Skip to Content, Navigation, or Footer.
The Post - Athens, OH
The Post

OU Zanesville to host Banned Book Café

Any list of essential children’s literature would be incomplete without Margaret Wise Brown’s “Goodnight Moon.” However, the book was included on a different list until 1972: the list of books banned by the New York Public Library. 

The history of book bans is full of head-scratchers like this one and the Ohio University Zanesville Campus Library hopes to help people understand this history and call into question trends of censorship in literature. 

Hosted Sept. 26, students and community members are encouraged to learn about and discuss banned or challenged books while enjoying selections of food and drink at the annual Banned Book Café. One of the main organizers of the event is Jennifer Lisy, an assistant professor of instruction in early childhood and elementary education on the OU Zanesville campus. 

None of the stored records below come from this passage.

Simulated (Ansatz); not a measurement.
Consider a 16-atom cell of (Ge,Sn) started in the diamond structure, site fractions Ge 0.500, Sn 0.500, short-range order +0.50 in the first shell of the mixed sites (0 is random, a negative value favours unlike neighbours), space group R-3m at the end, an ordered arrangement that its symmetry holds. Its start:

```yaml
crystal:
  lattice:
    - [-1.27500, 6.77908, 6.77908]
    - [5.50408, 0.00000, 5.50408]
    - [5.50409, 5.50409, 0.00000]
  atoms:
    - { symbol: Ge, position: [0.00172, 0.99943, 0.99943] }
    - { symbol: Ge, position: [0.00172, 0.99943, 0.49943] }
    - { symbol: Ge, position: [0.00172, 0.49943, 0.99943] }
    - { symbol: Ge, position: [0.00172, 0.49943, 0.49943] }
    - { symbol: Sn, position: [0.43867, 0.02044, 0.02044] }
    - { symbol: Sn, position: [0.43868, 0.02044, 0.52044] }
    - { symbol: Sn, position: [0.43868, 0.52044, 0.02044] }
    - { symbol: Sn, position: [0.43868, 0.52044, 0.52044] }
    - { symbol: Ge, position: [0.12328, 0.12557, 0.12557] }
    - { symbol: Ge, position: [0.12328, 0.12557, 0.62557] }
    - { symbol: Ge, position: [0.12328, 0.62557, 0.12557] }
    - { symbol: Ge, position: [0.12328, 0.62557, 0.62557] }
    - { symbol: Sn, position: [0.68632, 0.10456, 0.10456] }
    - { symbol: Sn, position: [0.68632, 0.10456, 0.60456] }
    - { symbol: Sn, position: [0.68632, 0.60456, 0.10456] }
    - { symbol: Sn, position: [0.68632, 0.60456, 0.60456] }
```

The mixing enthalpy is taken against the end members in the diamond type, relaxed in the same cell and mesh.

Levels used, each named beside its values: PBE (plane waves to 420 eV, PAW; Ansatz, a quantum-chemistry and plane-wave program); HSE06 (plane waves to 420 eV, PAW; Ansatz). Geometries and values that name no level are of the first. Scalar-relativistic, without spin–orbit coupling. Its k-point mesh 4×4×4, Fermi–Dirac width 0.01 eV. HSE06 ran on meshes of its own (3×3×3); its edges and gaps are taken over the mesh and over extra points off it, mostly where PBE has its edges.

The Banned Book Café began in 2022 as an exclusive event for students in Lisy’s Children’s Literature course. The following year, the event invited collaboration from the Rising Educators of Ohio University Zanesville and the Muskingum County Library System, or MCLS. 

“We were hesitant to invite community members to our first big event because of the types of things that we have seen at school board meetings … we were afraid we were going to have protesters … and so we kept it as a campus-only, student-only event,” Lisy said. 

This year, the invitation has been extended to anyone who cares to attend, from students who stumble upon the event to curious community members. 

“Banned Books Week and the café itself are really about education and informing people and providing people with information,” said Sean Fennell, the MCLS marketing and community relations director. “This is not an overly judgmental space, it’s just about letting people know these are some of the things libraries have historically dealt with and continue to deal with to this day.” 

The Banned Book Café will be a judgment-free space because of the range of books included on the list of bans and challenges, including books of the Bible to literature targeted for its ties to the LGBTQ+ community. 

“There are books that are banned and challenged from both ends of the political spectrum,” Lisy said. 

By including such a range of polarizing topics in their discussions, the organizers of the Banned Book Café hope the event encourages conversation surrounding how one family’s rules should influence a library community and how personal relationships with books can cause people to be affected by book bans. 

“I think those conversations can be difficult, but I think being able to actually touch and see and look at and remember these books from childhood can be really powerful,” Lisy said. 

The tangible setup of the café is described by Haley Shaw, the MCLS youth services manager, as a “book tasting” which encourages participants to engage in samples of banned books and fill out a booklet to guide their thoughts and discussions. 

“We have all the books laid out on the tables and information about those books and why they may have been banned or challenged in the past,” Shaw said. 

The list of banned and challenged books of the past and present is exhaustive. Fennell has rarely encountered a person who can’t find a personal favorite book even in the library’s small selection of books off of that list. 

“It also really demonstrates in a very personal and meaningful way … how slippery that slope can be of banning books,” Fennell said. “If we ban a book for this reason, it leaves all of these books open to banning.” 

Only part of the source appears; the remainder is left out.